The reported structure when this news first surfaced last October hasn't changed, as far as I know. 

-Forty-plus teams will be cut.  The number fluctuates because some current Independent League teams may be absorbed into affiliated ball; the more that are brought in mean more current affiliates will be dumped. 
-There will be 120 affiliates, four for each MLB team:  AAA, AA, High A and Low A.
-The short-season A (NY-Penn and Northwest) and Rookie levels (Appalachian and Pioneer) will no longer exist (though the Northwest is reportedly getting bumped up to a full season league). 
-Teams will still field one team at their Spring Training facility (Gulf Coast League and Arizona League).  I believe they're also limited to one Dominican League team, too.  But those are less affiliates and more organized scrimmages.

MLB's stated goals:  Better facilities, less travel within leagues, and better geographical alignment, both in terms of distance between affiliates and their parents, and affiliates within a farm system (less travel for teams' roving instructors jumping from one affiliate to the next).

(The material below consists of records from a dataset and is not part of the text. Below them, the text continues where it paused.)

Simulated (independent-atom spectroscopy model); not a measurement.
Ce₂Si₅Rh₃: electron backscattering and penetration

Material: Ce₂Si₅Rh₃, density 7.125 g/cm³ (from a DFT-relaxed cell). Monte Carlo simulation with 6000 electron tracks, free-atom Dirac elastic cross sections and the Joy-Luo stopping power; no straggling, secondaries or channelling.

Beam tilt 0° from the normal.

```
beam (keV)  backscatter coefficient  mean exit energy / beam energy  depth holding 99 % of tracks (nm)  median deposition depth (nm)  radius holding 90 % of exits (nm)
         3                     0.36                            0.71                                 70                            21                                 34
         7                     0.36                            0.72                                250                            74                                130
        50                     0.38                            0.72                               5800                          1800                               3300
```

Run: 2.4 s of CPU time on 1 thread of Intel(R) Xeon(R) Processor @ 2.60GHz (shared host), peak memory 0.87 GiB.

This assume the two sides will come to an agreement; the current one expires at the end of this month.  MLB can walk away if they want and spin up their own development system.  That would be a headache for them, but it's possible.  And I'd bet most current affiliates would be more than willing to leave the current entity that is Minor League Baseball and follow MLB to the new development league.  Minor League Baseball has very, very little power here; this is a one-sided negotiation.  MLB is going to run things regardless of how it happens.